It’s not just individuals that operate this way. Part of the reason we are unable to achieve clarity on the simplest of ground-level facts is that many institutions of knowledge production — from media outlets to think tanks to colleges and universities — have themselves become partisans in political struggles and culture wars. People have few sources that are trusted across the political spectrum. For those who want a more comprehensive understanding of where the evidence points on various issues, there aren’t many places to turn.

Americans seem to be deeply dissatisfied with this status quo. Trust in institutions related to knowledge and information production has consistently declined over the past 50 years. This is likely related to the growing politicization within and about these institutions. A recent study reveals that highly politicized institutions are less trusted, even by those sharing the institution’s ideological slant.

There’s a strong appetite among Americans for more balanced, objective analysis. This presents a strong moment of opportunity for those committed to addressing persistent failures in institutions tied to knowledge production.

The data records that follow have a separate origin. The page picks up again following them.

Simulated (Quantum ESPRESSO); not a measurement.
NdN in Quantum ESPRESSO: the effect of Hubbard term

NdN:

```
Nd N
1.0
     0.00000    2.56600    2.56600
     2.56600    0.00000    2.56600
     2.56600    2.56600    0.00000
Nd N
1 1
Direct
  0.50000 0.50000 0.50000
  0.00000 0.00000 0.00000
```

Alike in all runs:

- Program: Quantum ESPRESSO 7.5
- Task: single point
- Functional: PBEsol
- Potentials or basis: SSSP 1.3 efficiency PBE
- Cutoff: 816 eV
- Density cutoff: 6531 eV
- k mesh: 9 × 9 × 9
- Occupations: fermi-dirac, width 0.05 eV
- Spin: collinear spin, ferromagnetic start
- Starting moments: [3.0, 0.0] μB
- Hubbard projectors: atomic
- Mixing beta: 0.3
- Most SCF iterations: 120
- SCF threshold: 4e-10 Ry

One promising approach that can actually harness people’s divergent commitments in the service of truth-seeking is adversarial collaboration between academics who disagree. These collaborations compel participants to reckon more fully with the arguments and inconvenient data of the “other side” and build out a zone of common reality. For instance, a recent paper produced via adversarial collaboration on gender bias in academia found that there has been genuine and significant progress in many dimensions of gender discrimination. Along some dimensions, gaps between men and women have more or less completely closed. However, along other dimensions, evidence of bias does persist. That is, both sides of the discussion were importantly correct in different respects, and as a result of the adversarial collaboration we now have a fuller understanding of the specific ways in which the different narratives are true, and more important, how they might cohere or be reconciled into a more complete and nuanced perspective.

University of Pennsylvania’s Adversarial Collaboration Project aims to fund and help organize more original research of this nature that harnesses competing viewpoints. For those interested in addressing polarization or eroding faith in the press or higher ed, this could be an important model to draw from.

What could the simplest instantiation of this look like? For each major policy issue, have a couple of analysts from different sides of an issue collaborate to produce three-to-five-page briefs that accurately capture the diversity of opinion and try to establish some common ground or shared facts. Post the document online and have the authors respond to the highest-quality comments either directly or in a follow-up brief. Extremely basic? Yes. However, it could provide a desperately needed empirical common ground, plugging a gaping hole that is tearing apart our nation of more than 330 million.

By simply ensuring that all perspectives are represented fairly, it would likely build a large audience very fast, much as Hadit’s Substack has. And something as rudimentary as having participating scholars engage with high-quality comments could help give everyday Americans more of an opportunity to have a voice in science, its findings, and their implications and applications.